The Internet of Things (IoT): If you haven’t heard about it yet, you’re not paying attention. The IoT represents the use of technology and how we use it to connect to the cloud network (the internet) in order to better understand our environment, and all that entails including people and things.
It’s a heavy concept and a lot of what you read these days ties the IoT to smart technology: Smart homes, smart cars, smart robots. It’s all interactive and the resulting technology is tied to human thought. In this regard, the IoT is very seductive and very intriguing.
But the discussion of the IoT is much less prosaic if we think in more realistic terms. In an ongoing video series, Gary Barnett, Chief Analyst for Ovum’s Software team, talks about how the Internet of Things will fundamentally affect and evolve everyday global processes.
Below is a brief of Barnett’s primary points as to how the IoT can do a world of good (in case watching a 9:12 video isn’t your jam):
The untapped future of the IoT has to do with TeleHealth. In other words, making healthcare accessible to the world’s population. That may go against the grain of the billions of dollars of revenue that healthcare generates, but the fact of the matter, explains Barnett, is that if we can deliver healthcare to the masses without having them come into the office, we begin to streamline the entire process of staying well.
Maybe it’s something as simple as monitoring one’s blood pressure or blood sugar levels. Maybe it’s something a little more in depth like an actual exam. One thing is certain, the IoT’s impact on health is already happening but he surface hasn’t even begun to be scratched.
We get caught up in the big-ticket items of the Internet of Things and smart technology. We can potentially talk to our cars, our refrigerators, our garage doors. But Barnett explains, and rightfully so, that a whopping 99 percent of IoT devices are invisible to us because the technology exists within the industry infrastructure.
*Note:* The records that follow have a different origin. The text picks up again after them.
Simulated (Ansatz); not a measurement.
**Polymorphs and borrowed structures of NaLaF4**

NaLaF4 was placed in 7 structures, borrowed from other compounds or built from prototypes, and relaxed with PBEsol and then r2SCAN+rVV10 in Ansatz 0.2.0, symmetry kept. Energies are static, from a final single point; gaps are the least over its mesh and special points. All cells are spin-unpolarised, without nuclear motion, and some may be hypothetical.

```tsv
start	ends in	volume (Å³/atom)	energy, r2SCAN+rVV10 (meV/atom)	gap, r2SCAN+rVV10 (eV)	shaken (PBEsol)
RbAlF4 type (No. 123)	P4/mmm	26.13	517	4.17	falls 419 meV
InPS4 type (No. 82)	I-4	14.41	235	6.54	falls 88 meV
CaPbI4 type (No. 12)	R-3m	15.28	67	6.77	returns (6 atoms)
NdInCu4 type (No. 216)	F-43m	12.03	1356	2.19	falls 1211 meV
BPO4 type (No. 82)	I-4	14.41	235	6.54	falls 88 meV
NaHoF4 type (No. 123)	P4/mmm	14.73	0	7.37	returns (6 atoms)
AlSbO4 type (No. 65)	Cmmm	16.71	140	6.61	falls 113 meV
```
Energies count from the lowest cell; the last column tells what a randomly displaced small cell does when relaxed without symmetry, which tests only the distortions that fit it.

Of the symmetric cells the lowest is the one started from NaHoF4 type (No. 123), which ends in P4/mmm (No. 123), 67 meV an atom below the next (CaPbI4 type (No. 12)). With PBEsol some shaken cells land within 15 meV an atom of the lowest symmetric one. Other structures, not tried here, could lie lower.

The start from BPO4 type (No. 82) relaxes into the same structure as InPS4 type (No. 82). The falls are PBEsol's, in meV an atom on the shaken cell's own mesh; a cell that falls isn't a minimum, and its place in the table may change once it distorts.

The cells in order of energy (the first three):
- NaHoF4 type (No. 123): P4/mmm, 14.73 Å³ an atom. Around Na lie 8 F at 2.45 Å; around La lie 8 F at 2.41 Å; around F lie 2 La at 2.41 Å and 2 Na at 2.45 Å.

IoT technology is just now being introduced in supply chain management. Sensors that monitor and provide data regarding a product’s delivery: Was it broken? Scratched? Sensory data can provide the where and how to that question. By doing so, process management can make huge strides in efficiency.
The third point of Barnett’s triad involves agriculture. The data management that the IoT provides could potentially alter the processes for growing crops or managing livestock. Is every inch of a 100 acre farm being over or under fertilized? Watered? Or what about food supply management? It is no secret that nearly 3 percent of crops produced get wasted in one way or another. How many more mouths could be fed if that didn’t happen?
The here and now
The exciting thing about how the Internet of Things can improve our lives isn’t about telling your refrigerator to order milk. It’s about tapping into the cloud’s potential to reach lives and make those lives better.